The government has announced plans to scrap the 'Brexit bonus', which would have paid farmers and landowners to enhance nature, with different organisations calling it an "all-out attack" on the environment.

Environmental groups and some farmers worry the government could water down the overhaul, known as Environmental Land Management Schemes (ELMS), but the National Farmers' Union (NFU) had requested a delay. ELMS is designed to replace the EU's Common Agricultural Policy (CAP). ELMS was the biggest shake-up of farm policy in England for 40 years, introduced after Brexit to replace the EU's CAP payouts.

A government spokesperson confirmed it was "rapidly reviewing" its plans. The current grants were worth about £3.5bn annually and the majority were paid based on how much land each individual farmer owned, leading to criticisms that the payments benefitted the wealthiest.

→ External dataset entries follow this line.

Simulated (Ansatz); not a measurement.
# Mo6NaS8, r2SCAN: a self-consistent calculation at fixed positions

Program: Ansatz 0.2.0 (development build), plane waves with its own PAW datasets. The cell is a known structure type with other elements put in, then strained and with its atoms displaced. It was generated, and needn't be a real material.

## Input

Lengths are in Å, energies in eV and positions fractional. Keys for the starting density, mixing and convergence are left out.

Agricultural intensification has led to major biodiversity loss in the UK over recent decades (Row17 / commons.wikimedia.org).

The new ELMS subsidy framework was cast into doubt after a number of landowners and farmers had meetings about the scheme with the Department for Environment, Food and Rural Affairs (DEFRA) cancelled.

Cambridgeshire farmer Martin Lines, who is chairman of the Nature Friendly Farming Network, which promotes sustainable farming, said that any delay to the ELMS scheme would deny farmers crucial support to adapt to a changing climate. "If the government is stalling ELMS, it is failing any duty of leadership in maintaining momentum and building resilience," he said.

ELMS is made up of three payment schemes: the sustainable farming incentive, local nature recovery and landscape recovery. Under the system, farmers could be paid subsidies based on a range of environmental work, from improving water and soil health and creating wildlife habitats to rewilding whole landscapes.

But those with smaller farms had voiced concerns that the new nature-friendly system would not offer them enough to stay in business. NFU president Minette Batters said her organisation had wanted a delay to the scheme's introduction. "We called for a delay not because we wanted to hang on to the status quo but because we believe that the SFI needed to have more detail and it needs to be profitable," she said.

In response to the announcement, the RSPB said on Twitter: "Yet another Government attack on nature? The third in as many days?" and added that similar but smaller schemes in effect since the 1990s had "helped many threatened species recover, such as Cirl Bunting".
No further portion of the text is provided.